Citing the ethics complaints filed against House Intelligence Committee Chairman Devin Nunes (R-CA) charging that he “may have made unauthorized disclosures of classified information, in violation of House Rules, regulations, or other standards of conduct,” Judicial Watch wrote:

If the standard for filing a complaint or opening an ethics investigation is that a member has commented publicly on matters that touch on classified information, but the member does not reveal the source of his or her information, then the complaints against Chairman Nunes are incomplete insofar as they target only Nunes.  At least two other members of the House Intelligence Committee have made comments about classified material that raise more directly the very same concerns raised against Chairman Nunes because they appear to confirm classified information contained in leaked intelligence community intercepts.

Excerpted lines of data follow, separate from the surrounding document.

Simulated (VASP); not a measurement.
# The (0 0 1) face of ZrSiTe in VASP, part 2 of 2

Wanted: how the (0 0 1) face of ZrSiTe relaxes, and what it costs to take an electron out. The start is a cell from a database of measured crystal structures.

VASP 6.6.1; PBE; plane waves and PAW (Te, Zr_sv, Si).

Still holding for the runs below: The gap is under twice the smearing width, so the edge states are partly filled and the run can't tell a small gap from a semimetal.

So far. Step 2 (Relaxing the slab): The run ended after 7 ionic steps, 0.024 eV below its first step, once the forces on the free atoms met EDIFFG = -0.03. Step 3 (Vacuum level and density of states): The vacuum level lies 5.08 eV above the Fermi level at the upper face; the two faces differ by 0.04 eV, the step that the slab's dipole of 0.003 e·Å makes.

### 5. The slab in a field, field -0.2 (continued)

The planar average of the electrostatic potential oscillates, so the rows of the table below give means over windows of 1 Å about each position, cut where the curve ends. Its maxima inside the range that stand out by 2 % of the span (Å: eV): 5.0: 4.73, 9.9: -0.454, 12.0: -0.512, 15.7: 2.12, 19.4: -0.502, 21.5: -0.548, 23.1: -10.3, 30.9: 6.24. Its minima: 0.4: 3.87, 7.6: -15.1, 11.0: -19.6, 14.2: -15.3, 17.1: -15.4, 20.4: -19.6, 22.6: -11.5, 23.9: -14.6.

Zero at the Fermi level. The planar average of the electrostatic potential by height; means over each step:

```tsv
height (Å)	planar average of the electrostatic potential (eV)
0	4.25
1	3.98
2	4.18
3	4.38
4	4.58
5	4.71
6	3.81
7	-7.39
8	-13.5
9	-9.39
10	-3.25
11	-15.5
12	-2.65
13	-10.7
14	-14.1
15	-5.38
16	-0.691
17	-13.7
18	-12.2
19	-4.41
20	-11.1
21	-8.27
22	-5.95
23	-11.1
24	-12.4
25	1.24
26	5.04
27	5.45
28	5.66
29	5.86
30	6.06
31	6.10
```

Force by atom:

On March 21, 2017, the Ranking Member of the House Intelligence Committee, Rep. Adam Schiff spoke to an audience at the Brookings Institution in which he commented on an intelligence community intercept of a December 29, 2016 conversation between Russian Ambassador Sergey Kislayak and retired U.S. Army General Michael Flynn, who had been selected by then-President Elect Donald Trump to serve as National Security Advisor.  Both the fact of the conversation and the conversation’s contents were leaked to the news media and reported widely.  In his Brookings Institution speech, Rep. Schiff stated:

And then you have leaks that expose malfeasance or illegality.  Now, I put that kind of leak, I put the Flynn leak in that category.  And what was most disturbing to me, frankly, about that was:  here you had a situation where the president is informed that his national security advisor . . . has lied to the vice president, and probably others . . . about a conversation with the Russians over sanctions imposed over hacking in the election to help the president.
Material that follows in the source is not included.